Free Malaysia Today
Singapore has made its position on minimum wage as clear as those jousting for it: there will be none of it as far as the city-state is concerned.
That much came became clear when the Republic’s labour chief, Lim Swee Say, argued forcefully against the implementation of such a scheme.
In excerpts carried by the nation’s only “visible” broadsheet, The Straits Times, Lim, who is also a minister in the Singapore Cabinet, said a minimum wage policy will “not work”.
Instead what he advocates is a so-called regime of promoting minimum skills for the nation’s workforce — a typical throwback to Confucian precepts of teaching a man to fish rather than giving him a fish every day!
There is nothing morally wrong with what Lim had proposed. Even ideologically, too, such a scheme is very much in keeping with the city-state’s preference for self-reliance over any remotely perceived notion of taking hand-outs.
But as matters stand, today’s world is far more complex than the medieval China the sage extolled.
And today’s world is also certainly more economically dynamic than the pastoral world from where Confucius preached.
Minimum wage will almost certainly be a hot political potato in the run-up to the general election, which the city-state must call by February 2012.
A similar bread-and-butter issue which became a hot topic in the 1984 general election was the mandatory retirement age. The same ruling clique of the Peoples’ Action Party (PAP) announced that it would defer the mandatory retirement age.
This controversy in Singapore some 26 years ago caused a swing in votes. It was a “watershed” of sorts because for the first time in many years the Singaporean electorate was riveted to highly-charged political debates, something never before seen in the nation’s long history.
Disparity in treatment
According to the Temasek Review, “inequalities can only expand” if a minimum wage policy is not followed through.

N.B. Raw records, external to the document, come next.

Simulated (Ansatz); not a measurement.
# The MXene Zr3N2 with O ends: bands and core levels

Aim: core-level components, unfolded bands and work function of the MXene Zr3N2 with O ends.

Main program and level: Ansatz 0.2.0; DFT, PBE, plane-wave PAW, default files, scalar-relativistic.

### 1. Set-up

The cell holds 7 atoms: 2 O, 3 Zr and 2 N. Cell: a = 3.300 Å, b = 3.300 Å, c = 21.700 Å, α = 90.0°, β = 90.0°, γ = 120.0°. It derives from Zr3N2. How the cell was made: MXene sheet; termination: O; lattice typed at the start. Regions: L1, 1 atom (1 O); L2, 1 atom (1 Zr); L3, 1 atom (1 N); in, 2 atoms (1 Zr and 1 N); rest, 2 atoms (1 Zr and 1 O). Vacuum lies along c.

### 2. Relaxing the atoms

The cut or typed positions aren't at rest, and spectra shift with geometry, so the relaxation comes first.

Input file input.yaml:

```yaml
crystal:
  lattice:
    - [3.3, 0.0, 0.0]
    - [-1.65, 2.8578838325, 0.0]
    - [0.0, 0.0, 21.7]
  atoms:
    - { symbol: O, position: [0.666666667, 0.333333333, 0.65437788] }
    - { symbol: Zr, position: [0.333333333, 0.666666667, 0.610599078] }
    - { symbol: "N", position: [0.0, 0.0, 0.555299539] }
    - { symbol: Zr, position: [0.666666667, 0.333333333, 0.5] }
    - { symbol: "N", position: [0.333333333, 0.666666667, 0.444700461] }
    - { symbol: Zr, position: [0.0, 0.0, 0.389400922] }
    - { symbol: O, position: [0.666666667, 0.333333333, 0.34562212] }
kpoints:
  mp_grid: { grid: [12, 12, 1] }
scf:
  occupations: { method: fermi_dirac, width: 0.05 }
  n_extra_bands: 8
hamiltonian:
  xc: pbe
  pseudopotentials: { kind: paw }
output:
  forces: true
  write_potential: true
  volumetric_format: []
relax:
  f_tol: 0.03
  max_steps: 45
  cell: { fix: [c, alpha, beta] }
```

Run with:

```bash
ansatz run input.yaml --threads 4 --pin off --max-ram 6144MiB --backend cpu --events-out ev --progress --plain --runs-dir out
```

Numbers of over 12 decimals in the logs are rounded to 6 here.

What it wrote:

The website’s main grouse has been of the disparity in treatment meted out to landlords and the minions (workers) serving their bosses meekly.
“You never hear Lim (Swee Say) urging landlords to keep rents low or that electricity tariff, which is the second highest in the world, should be reduced to keep Singapore competitive. Lim believes in making workers ‘cheaper’ to stay competitive as part of his CBF (cheaper, better faster) strategy.”
Yet, based on anecdotal and empirical evidence, it cannot be dismissed that an underclass in Singapore is indeed growing.
And that, according to the website, has largely to do with the “influx of cheap imported labour, regressive taxation policies and erosion of labour rights and benefits”.
Singapore has always opined that it does not have the natural resources that Malaysia and other neighbouring countries have for it to hand out largesse.
Hong Kong, too, does not have the kind of resources that Malaysia has.